Cycling is like life. Cycling with no goal is meaningless. What meaning is there cycling in circles? Or living aimlessly? Meaning comes from direction and destination. Join me in my life's journey on a mountain bike :)

Blogging since 2003. Thank you for reading :))

Sunday, May 22, 2011

Epochal change

May distance: 471

Punggol, 35 km. There used to be a village here. I know someone who saw the sun rise while brushing her teeth. There were seafood restaurants too. Then, they were all cleared, and the land lay fallow for perhaps two decades. Wide open space, with nothing but beige sand, blue sky and green vegetation. Then, it got boarded up, no entry except for orange bulldozers and other big construction machines. Now, it's a park.
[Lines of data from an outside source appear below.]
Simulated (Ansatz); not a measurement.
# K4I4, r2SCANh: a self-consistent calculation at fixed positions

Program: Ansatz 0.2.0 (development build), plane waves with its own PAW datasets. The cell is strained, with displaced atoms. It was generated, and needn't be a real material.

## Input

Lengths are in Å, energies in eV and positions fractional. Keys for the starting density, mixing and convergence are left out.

Why were the villagers chased away and the restaurants cleared? Pollution control, progress? Why did the land lie fallow for decades? Now it is going to be a scenic park, to be enjoyed by many. Somehow, I prefer it the way it was, rustic and scenic.

Tuesday, May 17, 2011

Where do we go from here?

Lorong Halus, 38 km. Public holiday. "Shake legs" at home, then pedal. Ah, a river without concrete banks, a trail without asphalt. My fat tyres roll with little effort. Then, the trail narrows. Tall grass, soggy ground, pools of black water that swallow my rims and dirt that goes "scrape scrape" between brake pads and rims. Vegetation blocks what's left of the path. But people have been here before me. I walk around the obstacle, the undergrowth wrapping itself around pedals.

Can I tell where the river begins and where the bank ends when I'm off the path? I reach what seems to be a dead end, underneath a bridge. There are two fishermen there, dressed in business casual. I guess they're workers from China. I ask one of them for directions. He certainly didn't cycle to this spot! I backtrack, and meet another mountain biker. He's going past the "dead end" and claims it's passable. He's heading towards storm clouds. Well, I've had enough of water beneath my feet, no thanks to more water from the sky.

As I backtrack, I come across a make-shift bridge and wonder if I should cross to the other bank. I decide to stick to the tried and tested. Good thing I did. Though the grass looked greener on the other bank, it turns out, from a proper vantage point, that there's no trail over there.

Sunday, May 15, 2011


Lorong Halus, 51 km. This new decade of this century is so eventful. The Jasmine Revolution takes place in the Middle East. Osama is killed a decade after 9/11. Japan is hit by a triple whammy. In Singapore, the ruling party gets its lowest share of the popular vote ever, which reflects voter disatisfaction.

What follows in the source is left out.